Metra has a police force of just over 100. Over the years, it's had issues. Metra wanted an outside review, and on Wednesday released a report that is a stinger.
The law enforcement advisory firm Hillard Heintze says the Metra police force has suffered from an "absence of leadership", burdened by an "overtime budget that is extremely high..." with officer training that is "poorly coordinated," often "lacking in the basics," and most significantly that its mission is "antiquated", and "very unclear," with an emphasis on protecting property and equipment first.
"Passenger safety has always been important to Metra, but we want to help shape and shift that key message to where that is number one," said Arnette Heintze, Hillard Heintze.
Which suggests a lesser emphasis on cops in squads patrolling property and more officers patrolling on trains-- in uniforms or plainclothes-- which Metra says is already being done.
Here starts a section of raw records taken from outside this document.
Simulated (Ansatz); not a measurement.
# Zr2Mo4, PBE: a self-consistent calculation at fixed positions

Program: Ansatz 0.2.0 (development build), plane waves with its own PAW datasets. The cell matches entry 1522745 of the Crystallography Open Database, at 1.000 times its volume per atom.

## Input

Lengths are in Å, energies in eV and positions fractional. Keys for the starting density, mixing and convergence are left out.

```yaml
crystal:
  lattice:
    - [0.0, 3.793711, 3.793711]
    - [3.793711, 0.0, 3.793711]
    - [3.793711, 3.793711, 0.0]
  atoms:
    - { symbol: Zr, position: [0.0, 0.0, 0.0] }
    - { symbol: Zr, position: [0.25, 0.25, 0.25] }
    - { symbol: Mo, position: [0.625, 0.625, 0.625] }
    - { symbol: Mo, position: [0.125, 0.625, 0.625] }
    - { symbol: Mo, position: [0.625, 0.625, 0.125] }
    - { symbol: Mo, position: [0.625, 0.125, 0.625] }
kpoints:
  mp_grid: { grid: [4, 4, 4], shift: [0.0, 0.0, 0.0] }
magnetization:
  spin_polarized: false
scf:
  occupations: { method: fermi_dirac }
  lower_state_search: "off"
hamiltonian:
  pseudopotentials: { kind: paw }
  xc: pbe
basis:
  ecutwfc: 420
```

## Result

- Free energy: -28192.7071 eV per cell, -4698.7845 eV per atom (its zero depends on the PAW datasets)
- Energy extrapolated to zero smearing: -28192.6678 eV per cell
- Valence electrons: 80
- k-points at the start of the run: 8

"Our mission is going to be refocused so we can identify areas that we can improve. That was one of the areas in the recommendations and since mid-2013 over 3,400 trains that have been ridden," said Don Orseno, interim executive director, Metra.
Metra insists that passengers have never been at risk and that its cops are pros, but it is beginning a top to bottom remake of a department that has had systemic problems with enormous ground to cover.
All this suggests that Metra may need to add more police officers. That may or may not be the case. Metra says it won't know until its police mission statement is fully revised in the next couple months.